Tame Apple Press in shock

The Tame Apple Press is in shock that their favourite company is being hauled before a Senate committee over its uses of location data and mobile phone privacy practices and the handling of customer data.

Four senior US House Republicans sent letters on Monday to the chief executives of Apple and Google asking questions about location data and mobile phone privacy practices and the handling of customer data.  While everyone expected Google to be in trouble, the tame Apple Press has done a sterling job portraying the company as not interested in stealing customer data.  Apple's official policy has been to charge users an arm and a leg for its products and not have to make money peddling their data to the highest bidder. 

The chairman of the Energy and Commerce Committee, Greg Walden, along with three other senior Republicans on the panel, wrote the companies “to probe the companies’ representation of third-party access to consumer data, and the collection and use of audio recording data as well as location information via iPhone and Android devices”.

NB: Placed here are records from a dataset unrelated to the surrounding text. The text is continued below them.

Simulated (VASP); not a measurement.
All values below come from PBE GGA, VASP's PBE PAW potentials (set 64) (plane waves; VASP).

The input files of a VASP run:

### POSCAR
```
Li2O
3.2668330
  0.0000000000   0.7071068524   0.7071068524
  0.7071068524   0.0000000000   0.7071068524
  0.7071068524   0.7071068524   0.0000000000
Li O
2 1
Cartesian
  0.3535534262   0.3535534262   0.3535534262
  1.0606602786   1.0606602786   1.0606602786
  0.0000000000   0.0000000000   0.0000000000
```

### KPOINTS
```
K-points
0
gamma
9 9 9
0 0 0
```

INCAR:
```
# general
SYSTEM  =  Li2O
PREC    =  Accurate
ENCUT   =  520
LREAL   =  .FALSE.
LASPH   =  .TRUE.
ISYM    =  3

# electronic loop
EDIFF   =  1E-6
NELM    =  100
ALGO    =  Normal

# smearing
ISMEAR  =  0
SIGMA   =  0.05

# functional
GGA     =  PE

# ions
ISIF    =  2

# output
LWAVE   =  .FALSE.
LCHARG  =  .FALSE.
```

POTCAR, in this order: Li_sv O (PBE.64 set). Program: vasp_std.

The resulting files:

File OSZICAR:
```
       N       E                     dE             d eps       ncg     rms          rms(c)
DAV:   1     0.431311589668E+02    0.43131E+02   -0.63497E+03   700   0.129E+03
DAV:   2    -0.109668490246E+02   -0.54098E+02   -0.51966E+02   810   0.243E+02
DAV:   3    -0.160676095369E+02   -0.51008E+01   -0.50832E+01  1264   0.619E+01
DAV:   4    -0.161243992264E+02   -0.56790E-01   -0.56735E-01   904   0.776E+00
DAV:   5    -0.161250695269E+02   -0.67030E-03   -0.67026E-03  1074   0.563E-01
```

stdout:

Alphabet said Monday that it would answer the committee’s questions. “Protecting our users’ privacy and securing their information is of the utmost importance to Google”, the company said..

An Apple spokesman declined to comment. The letters, made public by the committee on Monday, said the companies may be using consumer data, including location information and recordings of users “in ways that consumers do not expect”.

The letters cited reports that smartphones can, and in some instances, do, “collect ‘non-triggered’ audio data from users’ conversations near a smartphone in order to hear a ‘trigger’ phrase, such as ‘Okay Google’ or ‘Hey Siri’.” They said there have been suggestions that third-party applications have access to and use this ‘non-triggered’ data without disclosure to users.

The letters both ask if Google Android or Apple iPhones collect audio recordings of users without their consent and said the committee “is reviewing business practices that may impact the privacy expectations of Americans”.